May 16, 1999|MELVIN JULES BUKIET | Melvin Jules Bukiet is the author of "After" and, most recently, "Signs and Wonders." He teaches at Sarah Lawrence College

For Americans who came of age in the late 1960s and early 1970s, Vietnam will always occupy a larger space within the geography of our minds than it does on a map. Our vision of this place is, however, inextricably bound up with the American experience there. Besides the soldiers, diplomats and journalists we knew (mostly through television) and either hated, respected or pitied, there was another group of people whom it was almost too easy to overlook and who shared an interest in our country's little "police action."

The Vietnamese are still something of a mystery to us, and Tran Vu, born in Vietnam in 1962, presents a resonant vision of his native land and its natives in exile in "The Dragon Hunt," elegantly translated by Nina McPherson and Phan Huy Duong. We hardly catch a mention of the Vietnam War until the last story in this slim book, yet the five stories in this collection are clearly inspired by the devastation that occurred during those long, harsh years of conflict. Only catastrophe on a national scale could engender such chaos. Like war itself, the sequence of stories begins with clarity and ends in havoc.

The collection's first and most accessible story, "The Coral Reef," chronicles a misbegotten journey from Vietnam to somewhere, anywhere. After hundreds of people give their valuables to the authorities, they are crammed into the hold of a sea-bound vessel that ends up shipwrecked on a reef in the middle of the ocean, just as the survivors are later cast ashore in an unfamiliar nation. In its brutality and the straightforward manner of its prose, "The Coral Reef" couldn't help but remind this reader of Hemingway, but the rest of the stories in this book grow increasingly strange, as if the physical journey out of Vietnam was only a prelude to the bizarre psychic journey to come.

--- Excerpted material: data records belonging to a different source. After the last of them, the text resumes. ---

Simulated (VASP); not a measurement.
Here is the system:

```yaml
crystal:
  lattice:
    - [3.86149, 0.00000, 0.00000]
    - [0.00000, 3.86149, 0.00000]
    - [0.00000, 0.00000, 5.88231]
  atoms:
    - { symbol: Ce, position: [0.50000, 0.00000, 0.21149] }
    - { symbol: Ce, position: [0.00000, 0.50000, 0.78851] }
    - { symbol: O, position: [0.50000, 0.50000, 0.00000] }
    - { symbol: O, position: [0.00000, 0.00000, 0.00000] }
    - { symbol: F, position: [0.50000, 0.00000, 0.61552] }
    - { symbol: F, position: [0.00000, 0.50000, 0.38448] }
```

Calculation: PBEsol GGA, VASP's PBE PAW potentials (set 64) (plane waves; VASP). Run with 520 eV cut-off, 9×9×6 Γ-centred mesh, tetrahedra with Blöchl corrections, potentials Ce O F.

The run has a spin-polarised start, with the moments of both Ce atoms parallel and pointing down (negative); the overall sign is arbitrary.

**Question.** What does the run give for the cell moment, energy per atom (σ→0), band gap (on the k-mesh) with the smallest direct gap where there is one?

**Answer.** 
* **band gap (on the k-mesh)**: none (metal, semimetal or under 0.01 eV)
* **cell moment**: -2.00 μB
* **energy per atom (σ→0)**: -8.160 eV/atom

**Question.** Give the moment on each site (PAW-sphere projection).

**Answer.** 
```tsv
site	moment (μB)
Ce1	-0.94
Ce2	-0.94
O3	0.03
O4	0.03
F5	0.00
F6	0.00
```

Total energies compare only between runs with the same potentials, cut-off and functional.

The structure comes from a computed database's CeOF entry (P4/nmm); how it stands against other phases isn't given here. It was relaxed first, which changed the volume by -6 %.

In the second story, "Gunboat on the Yangtze," a blind and grotesquely disfigured young man and his older sister fall into incest, partially because no one else will have him--children shriek at the sight of his face--and because his soul has been equally disfigured. In the third story, "The Back Streets of Hoi An," Loan, a married woman, has an affair with a man named Lu under the spying eyes of their grossly goitered landlady. Between the couple's "twisted" and "reckless" liaisons, Lu further seduces Loan with tales of "the carnage of history." "All of Lu's stories ended in blood," a fitting conclusion because the street they live on is "like a corpse someone had laid out but forgotten to bury." Even the description of a mundane urban scene evokes anarchy and atrocity.

Vu's last two stories move more self-consciously into the realm of art and simultaneously become more dense, impacted and poetic in their language. "Nha Nam" involves a writer who, like Vu, has "a way of writing each sentence as if he were hacking at the trunk of a banana tree with a machete, making the sap spurt out of it." And the final, title story builds to an ominous semi-surreal crescendo. The atmosphere of "The Dragon Hunt, set on a fabulous estate where people eat the meat of mythical creatures, swirls and spirals so exotically that it's hard to tell what is a dream and what is reality, or if we're caught in a "Turkish tea"-induced hallucination as the multiple narratives all fuse into a phantasmagoric mix of legend and history.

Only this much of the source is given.